Family and friends of the British victims of the 11 September attacks have gathered at a sombre ceremony in London to mark the fifth anniversary.
Speeches touched on the bravery of victims' families
Sixty-seven white roses representing each of the victims were laid at the memorial garden near the US Embassy.
A minute's silence at 1346 BST recalled the exact moment when the first plane hit New York's World Trade Center.
A service also took place at the British Memorial Garden in Manhattan, which will open next year.
The event at London's own memorial garden, in Grosvenor Square, was organised by the US embassy.
Culture Secretary Tessa Jowell, who was given special responsibility for co-ordinating support for relatives of the British victims, represented the UK government.
In a short speech, Ms Jowell paid tribute to the bravery and strength of the families.
"In the years since, perhaps some of the rawness has healed. This garden has become a place of peace and remembrance," she said.
She laid a wreath in the garden before the 80 or so relatives, as did US Ambassador Robert Tuttle.
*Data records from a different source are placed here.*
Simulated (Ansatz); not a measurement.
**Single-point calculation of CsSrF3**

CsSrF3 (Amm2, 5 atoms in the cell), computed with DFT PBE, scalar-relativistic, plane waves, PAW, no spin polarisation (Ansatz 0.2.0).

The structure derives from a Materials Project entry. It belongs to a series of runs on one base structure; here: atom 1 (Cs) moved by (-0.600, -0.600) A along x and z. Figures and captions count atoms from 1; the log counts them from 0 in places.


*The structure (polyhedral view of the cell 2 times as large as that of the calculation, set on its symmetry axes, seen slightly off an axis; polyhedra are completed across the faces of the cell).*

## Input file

Investment bank Cantor Fitzgerald, which lost hundreds of employees, sent a large bouquet of lilies.
Speaking at the ceremony, Alex Clarke, chair of the September 11 Families Support Group, said the loss of her daughter, Suria, in the attack had never got any easier.
"What's five years? To us, I think it is just the same. The pain is always going to be there."
Jim Cudmore, treasurer of the group, said it had been a lovely day but some relatives missed the speeches because of heightened security around the US Embassy.
Later in the day, opposition leader David Cameron, carrying a large bouquet of white lilies and roses, visited the garden to pay his respects.
A free concert took place in the square in the evening with performances by 14-year-old singer Daisy Blue, from Swansea, and soprano Elin Manahan.
Speaking at the British Memorial Garden in New York, Prince Andrew said terrorism would never cause people to turn their backs on their core values.
"These bonds cannot nor will not be undone by those who stand for intolerance and hate."
Solidarity with US
He earlier said that he had a small insight into the anguish families suffered on the day, when he was unable to contact the Duchess of York.
She had been planning to visit her charity office in the World Trade Center on the afternoon of 11 September.
Patricia Bingley, 72, from Clacton-on-Sea, Essex, had flown to New York to remember her son Kevin Dennis, who was killed in the twin towers.
After the service at the British Memorial Garden, which she watched with her husband Terry, she said: "It seems like it's going to be a little English garden which we need here in New York for when British relatives come over.
"Prince Andrew had a chat with me and he was really nice.
"I feel much closer to my son here in New York, it's more comforting."
The memorial garden, just half a mile from where the strikes took place, will formally open next year.
Some 120 British police officers flew to New York at their own expense for the anniversary to show solidarity with US counterparts who lost their lives.
Thousands of City workers held a minute's silence and cricketer Shane Warne and rugby player Martin Johnson answered the phones on the trading floor of brokers BGC where revenue from the day's trading will go to charity.
And in Hayle, Cornwall, family and friends of British-born Rick Rescorla, who died after helping people leave the World Trade Center's South Tower, gathered at the town's memorial to him.